How Much Money You Need To Realistically Recreate The Scrooge McDuck ‘Gold Coin Swim’

by Matt Powers

After executing smart mortgage derivatives and diversifying high yield stocks, cash should start flowing freely, leaving the smart investor with even more questions, like “how do I protect my municipal bonds?” and, “should I invest in a C-Share or blend fund?” and, “how much money do I need to create giant floes of gold in a private vault and dive into it like Scrooge McDuck?”

In most money circles (insider tip: “money circles” is a term used by only the most elite investors), wealth is measured exclusively by how closely one can recreate this famed animation. It has come to represent success in America and anything less than doing the backstroke amongst a sea of Earth’s rarest metal should be considered an abject failure. A main problem of this measure, however, is that there is no agreed-upon Scrooge McDuck quantity of gold. In order to give the young investor a goal to shoot for, and to clear up this age-old question once and for all, the following is a precise judgment of exactly how money you need to be successful.

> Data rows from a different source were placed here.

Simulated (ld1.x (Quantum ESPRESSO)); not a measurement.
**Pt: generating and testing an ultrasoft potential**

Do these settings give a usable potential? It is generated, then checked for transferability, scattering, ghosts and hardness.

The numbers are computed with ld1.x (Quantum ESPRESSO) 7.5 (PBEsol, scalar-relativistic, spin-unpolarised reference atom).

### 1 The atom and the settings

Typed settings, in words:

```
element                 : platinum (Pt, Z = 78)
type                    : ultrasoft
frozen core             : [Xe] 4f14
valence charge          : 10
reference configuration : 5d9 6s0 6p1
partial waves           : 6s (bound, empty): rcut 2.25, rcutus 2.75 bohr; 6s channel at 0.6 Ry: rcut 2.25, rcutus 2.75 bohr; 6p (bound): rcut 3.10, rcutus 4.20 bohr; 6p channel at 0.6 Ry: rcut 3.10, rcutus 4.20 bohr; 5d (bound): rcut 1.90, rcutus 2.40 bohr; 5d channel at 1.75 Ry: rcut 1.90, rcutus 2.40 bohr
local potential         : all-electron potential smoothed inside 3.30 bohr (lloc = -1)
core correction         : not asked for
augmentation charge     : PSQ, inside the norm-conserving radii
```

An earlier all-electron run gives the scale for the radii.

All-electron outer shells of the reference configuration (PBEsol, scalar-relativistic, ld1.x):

Looking at some of the best pictorial evidence of the McDuck vault, it is evident that this large pile of gold on the left appears to be five feet tall. This is deduced under the assumption that the average duck 14 inches tall, which is then used comparatively to quantify the pile (5 ft = 4.3 duck heights). With a little calculus and graph-work, the rough integral can pinpointed to y=-x2–1x+5. This equation puts every “x” and every “y” value at exactly one inch, as seen below.

When the area under the curve is calculated (from x=-3 to x=5), it yields roughly 46 square inches. The assumption will be made here that one cubic inch is roughly one ounce of gold. To convert that into a dome shape the value is simply cubed, which becomes 97,366 ounces. Given that 1 ounce of gold is roughly $5.00, it can extrapolated that each large pile of gold in the vault is worth $486,830.

However, Scrooge McDuck was first drawn in 1947, therefore inflation must be adjusted for which totals a whopping 5.2 billion dollars per pile. In the picture, there are two smaller piles which roughly equal the larger doubling the total to 10.4 billion. However, the shadows in the corner suggest that the room is a least three times as large as it is. Therefore, Scrooge was privy to a cool 31.2 billion dollars.

This means that only the six richest people in the world could afford to pull off the Scrooge swim.

Swimming in gold truly is a marker for success, but for the world’s big wigs, there are goals beyond even this. Another famous picture of Scrooge McDuck skiing down a mountain of money is even more alluring still.

Calculating his velocity (roughly 5 m/s2) suggests that this mountain (of which we cannot see the summit) has a slope of 35 degrees, putting a rough estimate of the entire hill at 73.5 billion. Is it possible that McDuck pushed together his wealth to make this monstrosity? In theory, yes, but the eye line of McDuck (fixed at 8 degrees above the horizon relative to the slope) suggests that there are at least two other such mounds, putting his total wealth at over 210 billion, and well beyond the meager 70 billion of richest man in the world Carlos Slim Helu. It’s also heartening to see cash in this picture, as a diverse portfolio is always a successful one.

If you follow the rules of global trends, equity markets, and grizzled anthropomorphic birds, you will be well on your way to a swan (or shall we say “duck”) dive into nearly limitless gold.

Matt Powers is in his early twenties-ish. He is also good at making up fake math.